When treating radial flow problems using gels or similar blocking agents, hydrocarbon zones must be protected during gelant placement. Otherwise, the blocking agent will probably also damage the hydrocarbon zones.17 Mechanical isolation of zones is the most obvious method to protect oil zones during gelant placement. However, other methods exist—notably dual injection.7,23,42 As an example of dual injection, gelant might be injected down coiled tubing into the water zone while non-damaging water or hydrocarbon fluid is injected simultaneously down the annulus into the oil zone (while the two zones are in fluid communication). Downhole pressure gauges in the tubing and annulus are carefully monitored to maintain a very delicate pressure balance. Near the wellbore, this balance minimizes gelant crossflow into the oil zones and protective-fluid crossflow into the water zone. This method is of particular interest and value for wells where mechanical zone isolation is impractical, especially gravel-packed wells and wells with flow behind pipe. The method and its associated gel treatment will not be effective in cases where laterally extensive barriers (e.g., shale or anhydrite layers) are not present out away from the wellbore.26 The dual injection technique is considered to be an advanced zone isolation technique that must be carefully designed and tailored to individual well problems and often requires computer simulation support for its successful implementation. Refs. 23 and 42 describe field applications of the dual injection technique.
For gel applications in unfractured injection or production wells where crossflow does not occur, how much gel should be injected and what properties should the gel have? This question is easily answered by considering Fig. 1, which was generated using the Darcy equation for radial flow.43 This figure applies to gel treatments both in injection and productions wells.
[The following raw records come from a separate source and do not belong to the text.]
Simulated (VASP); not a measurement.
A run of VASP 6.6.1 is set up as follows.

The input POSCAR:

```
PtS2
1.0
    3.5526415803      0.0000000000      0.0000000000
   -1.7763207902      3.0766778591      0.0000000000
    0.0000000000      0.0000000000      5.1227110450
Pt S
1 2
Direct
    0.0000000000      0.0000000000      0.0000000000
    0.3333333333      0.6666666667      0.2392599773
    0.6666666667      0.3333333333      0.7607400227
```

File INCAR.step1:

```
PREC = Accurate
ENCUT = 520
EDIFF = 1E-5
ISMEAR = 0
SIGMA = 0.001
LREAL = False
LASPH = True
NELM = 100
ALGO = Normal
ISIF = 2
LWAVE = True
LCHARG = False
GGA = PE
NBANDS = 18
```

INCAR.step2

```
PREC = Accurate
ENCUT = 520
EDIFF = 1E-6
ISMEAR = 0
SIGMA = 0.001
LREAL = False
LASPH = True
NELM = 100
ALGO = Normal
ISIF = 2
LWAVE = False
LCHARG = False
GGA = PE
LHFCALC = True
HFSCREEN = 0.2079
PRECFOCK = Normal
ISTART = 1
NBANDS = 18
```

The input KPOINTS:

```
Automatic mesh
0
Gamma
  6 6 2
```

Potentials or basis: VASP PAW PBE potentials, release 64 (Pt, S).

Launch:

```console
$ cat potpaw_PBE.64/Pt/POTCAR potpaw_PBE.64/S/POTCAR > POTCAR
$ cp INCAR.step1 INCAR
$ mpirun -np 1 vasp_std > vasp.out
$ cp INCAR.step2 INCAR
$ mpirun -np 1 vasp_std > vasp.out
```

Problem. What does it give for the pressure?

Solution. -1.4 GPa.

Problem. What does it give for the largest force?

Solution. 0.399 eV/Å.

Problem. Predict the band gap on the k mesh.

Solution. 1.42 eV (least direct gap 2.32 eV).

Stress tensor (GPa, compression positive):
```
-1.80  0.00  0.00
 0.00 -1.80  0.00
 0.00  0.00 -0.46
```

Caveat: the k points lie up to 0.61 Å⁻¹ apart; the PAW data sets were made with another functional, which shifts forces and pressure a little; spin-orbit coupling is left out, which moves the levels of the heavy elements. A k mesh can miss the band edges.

Fig. 1 plots the fraction of original injectivity or productivity retained after a polymer or gel treatment as a function of the residual resistance factor (i.e., the permeability reduction provided by the polymer or gel). Fig. 1 applies to a waterflooded reservoir with a 40-acre, 5-spot pattern with a unit-mobility displacement. The wellbore radius was 0.33 ft. Two cases of radii of gelant penetration (rgel) are presented¾5 ft and 50 ft. A comparison of these two curves reveals that for a given residual resistance factor, the injectivity or productivity losses are not strongly dependent on the radius of gelant penetration. Therefore, the performance of the gelant treatment is not sensitive to the volume of gelant injected. A five-foot radius of penetration will often be adequate for many applications, if the gel can withstand the high pressure gradients near the wellbore. Fig. 1 also indicates the desired properties of the gel. In the water zones, for the typical range of gelant penetrations, residual resistance factors of 20, 50, and 100, will provide water productivity losses of 80%, 90%, and 95%, respectively. These values are adequate for most radial flow problems.
In some cases where cold water is injected into wells in hot reservoirs, thermal fractures may develop and extend a significant distance (e.g., 10 to 100 ft or more) from the wellbore.44,45 In these circumstances, the gel treatment should plug both the matrix and the fractures in the offending zone.
Many polymers and gels can reduce permeability to water (kw) more than that to oil (ko) or gas (kgas). For the credible experimental data reported to date, polymers and gels may reduce kw more than ko; however, they always reduce ko to some extent. In the best cases, Zaitoun and Kohler46 reported that adsorbed polymers significantly reduced kw at any given water saturation, while the oil relative-permeability curve was basically unaffected by the polymer. However, the polymer increased the irreducible water saturation, thus lowering the endpoint relative permeability to oil. Therefore, for all practical purposes in zones with high oil saturations, the polymer treatment reduces the effective permeability to oil to some extent.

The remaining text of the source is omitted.